On 30 January the US Navy carried out its second ‘freedom of navigation operation’ (FONOP) in the South China Sea in four months. The Chinese Ministry of Defence called the mission ‘intentionally provocative… irresponsible and extremely dangerous’ but that’s unlikely to deter the US. More FONOPs will follow because US maintains it is defending the ‘international rules-based order’ against efforts by China and others to rewrite the law of the sea. The missions are likely to push further into areas that China regards as sensitive and increase the risk of confrontation.
According to a statement from the Office of the US Secretary of Defense, the transit of the USS Curtis Wilbur was an ‘innocent passage within 12 nautical miles of Triton Island’, that is within the territorial sea of one of the Paracel Islands. The Paracels are occupied by China and claimed by Vietnam but the US was explicitly not intervening in that territorial dispute. Instead it claimed to be upholding general principles laid down in the UN Convention on the Law of the Sea (UNCLOS), which allows all ships the right of innocent passage through another country’s territorial waters. Article 19 of UNCLOS describes a passage as innocent, ‘so long as it is not prejudicial to the peace, good order or security of the coastal state’. Article 17 of the Convention makes no distinction between civilian and military vessels but several countries, including China, have argued that it does not apply to warships.
China’s 1992 Law on the Territorial Sea states that foreign military ships need Chinese government approval before entering China’s territorial sea (Article 6). China is not alone in this. At least 10 states, including Brazil, India, Malaysia and Vietnam, have domestic laws requiring foreign naval ships to either inform local authorities or seek permission before transiting either through their territorial sea (up to 12 nautical miles from shore) or Exclusive Economic Zone (up to 200 nautical miles from shore).

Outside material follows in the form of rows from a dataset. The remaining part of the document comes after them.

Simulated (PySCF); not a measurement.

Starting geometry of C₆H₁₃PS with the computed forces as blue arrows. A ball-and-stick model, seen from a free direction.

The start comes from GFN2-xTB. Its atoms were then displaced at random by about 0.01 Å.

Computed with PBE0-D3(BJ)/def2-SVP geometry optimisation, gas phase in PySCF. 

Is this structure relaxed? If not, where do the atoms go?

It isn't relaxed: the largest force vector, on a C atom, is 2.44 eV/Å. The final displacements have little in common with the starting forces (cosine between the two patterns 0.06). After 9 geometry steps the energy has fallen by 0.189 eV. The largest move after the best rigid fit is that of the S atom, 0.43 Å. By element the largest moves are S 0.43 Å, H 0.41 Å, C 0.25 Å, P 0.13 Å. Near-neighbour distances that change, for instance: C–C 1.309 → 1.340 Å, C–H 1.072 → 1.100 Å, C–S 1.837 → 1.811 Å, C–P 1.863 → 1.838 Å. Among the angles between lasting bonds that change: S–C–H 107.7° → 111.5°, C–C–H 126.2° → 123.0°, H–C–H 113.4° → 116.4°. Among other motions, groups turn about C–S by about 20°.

The US – and most other states with ocean-going navies – pointedly ignores these laws. Since 1979 the US has operated its Freedom of Navigation programme explicitly to challenge and prevent this becoming an accepted principle of international law. The Chinese Foreign Ministry’s response to the USS Curtis Wilbur’s FONOP was to call on the US to recognize Chinese maritime law – a position that the US has already rejected as incompatible with UNCLOS.
The United States has a political problem when it bases its actions upon UNCLOS, however. The US Senate has failed to ratify it. In August 2012, 34 Republican Party senators (a blocking minority) declared they would oppose ratification because UNCLOS creates the ‘International Seabed Authority’ to regulate economic activities in the deep ocean and because the Convention doesn’t explicitly grant states the right to gather intelligence at sea. Every relevant arm of the US government says these objections are spurious but that hasn’t persuaded the senators. Given their unilateralist sympathies and general disdain for the UN it’s unlikely that they will change their minds soon. The US Navy says it abides by the Convention’s provisions anyway, since they have now become part of customary international law, but its moral position would be made much stronger if 67 senators could vote in favour of it.
In November 2015 the Pentagon said it expects to mount at least two FONOPs in the South China Sea every quarter. In January 2016, the head of US Pacific Command, Admiral Harry Harris, told a Washington audience the missions would be ‘increasing in complexity and scope and in areas of challenge’. The US Navy is likely to challenge China over increasingly sensitive issues. One may be the question of ‘straight baselines’.
On 15 May 1996, the Chinese government declared what are called ‘straight baselines’ along its coast and around the Paracels. In the view of the United States – and many other countries – the lines are incompatible with UNCLOS. The Convention says straight baselines cannot be drawn around remote groups of islands and the Paracels are more than 260 kilometres (130 nautical miles) offshore.
How might a future United States’ FONOP challenge the straight baseline claims? One way might be for a warship to sail within 12 nautical miles of one of the Paracels in ‘innocent passage’ but then – in an area outside 12 nautical miles but within the straight baselines – carry out actions that are not ‘innocent’ such as military drills, turning on targeting radars or launching a helicopter. While the US would be perfectly entitled to do this within mainstream interpretations of UNCLOS, it’s almost certain that the Chinese military would find it provocative and might try to obstruct the FONOP with military or paramilitary forces (such as its maritime militia).
It’s worth noting that China’s position on ‘innocent passage’ is ambiguous. In September 2015, five Chinese warships sailed within 12 nautical miles of one of the US’s Aleutian Islands without seeking American approval. Around its own coasts, however, it continues to refuse this right to other countries’ naval vessels.
State of play
At the moment relations between the two navies appear to be very good. A few days before the FONOP the chiefs of the two navies, Admiral John Richardson and Admiral Wu Shengli, held a two-hour video conference discussing the situation in the South China Sea. The patrol of the USS Curtis Wilbur passed without incident. However, the US’s FONOPs will continue and China will continue to regard them as provocative. The US will claim it is acting within international law but China will claim it is violating its domestic law. Communication between the two will have to be clear and effective to avoid the possibility of confrontation.